Published 08/08/2024, 08:25 AM
Updated 08/08/2024, 09:46 AM
© Reuters. FILE PHOTO: A person buys lemons at a stall in a market in Monterrey, Mexico May 16, 2024. REUTERS/Daniel Becerril/File Photo

By Natalia Siniawski

(Reuters) -Mexico's headline inflation rate rose again in July, reaching a level not seen in over a year, while the core index showed signs of moderation, according to data released by statistics agency INEGI on Thursday.

Annual headline inflation in Latin America's second-largest economy hit 5.57% in July, in line with expectations in a Reuters poll but surpassing June's figure of 4.98% and reaching a level not seen since May of last year.

The inflation surge in July is expected to complicate the Mexican central bank's potential efforts to reduce its benchmark interest rate.

At the end of June, the bank decided to hold interest rates steady, after lowering it in March for the first time since it began its restrictive cycle in mid-2021. The bank noted that slowing inflation could pave the way for cuts.

The rise in the headline rate, alongside weakness in the peso, means the bank's interest rate decision later on Thursday would be a very "close call between a cut and a hold," said Kimberley Sperrfechter, emerging markets economist in Capital Economists. 
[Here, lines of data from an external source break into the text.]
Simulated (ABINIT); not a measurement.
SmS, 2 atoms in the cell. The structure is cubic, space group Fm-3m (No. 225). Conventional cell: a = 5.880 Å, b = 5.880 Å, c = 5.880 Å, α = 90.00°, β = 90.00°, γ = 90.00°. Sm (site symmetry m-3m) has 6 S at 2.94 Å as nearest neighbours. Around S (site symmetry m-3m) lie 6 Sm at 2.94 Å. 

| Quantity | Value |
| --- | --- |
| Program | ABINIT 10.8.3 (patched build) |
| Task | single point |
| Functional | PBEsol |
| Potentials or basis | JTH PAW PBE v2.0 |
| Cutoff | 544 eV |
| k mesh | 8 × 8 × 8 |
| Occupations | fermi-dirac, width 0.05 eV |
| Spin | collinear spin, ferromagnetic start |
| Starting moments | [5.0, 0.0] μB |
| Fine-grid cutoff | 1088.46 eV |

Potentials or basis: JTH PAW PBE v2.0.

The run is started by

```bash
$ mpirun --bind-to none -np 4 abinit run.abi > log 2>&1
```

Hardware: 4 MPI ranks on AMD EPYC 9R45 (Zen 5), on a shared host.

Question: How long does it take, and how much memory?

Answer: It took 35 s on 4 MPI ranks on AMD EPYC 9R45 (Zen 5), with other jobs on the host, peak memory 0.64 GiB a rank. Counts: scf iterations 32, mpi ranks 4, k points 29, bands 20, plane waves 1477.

Meanwhile, the closely watched core index, which is considered a more reliable measure of price trends as it excludes volatile energy and food prices, continued its annual decline, hitting 4.05% in the 12 months through July. 

In June, annual core inflation reached 4.13%. 

© Reuters. FILE PHOTO: A person buys lemons at a stall in a market in Monterrey, Mexico May 16, 2024. REUTERS/Daniel Becerril/File Photo

The results confirm that temporary factors continue to drive headline inflation pressures, but softening private demand continues to push core inflation lower, said Andres Abadia, Pantheon Macroeconomics' chief Latin America economist.

"The near-term outlook has deteriorated due to global turmoil. But the lagged effect of tight financial conditions and increased policy uncertainty will help keep inflation relatively moderate, in the very near term," he added.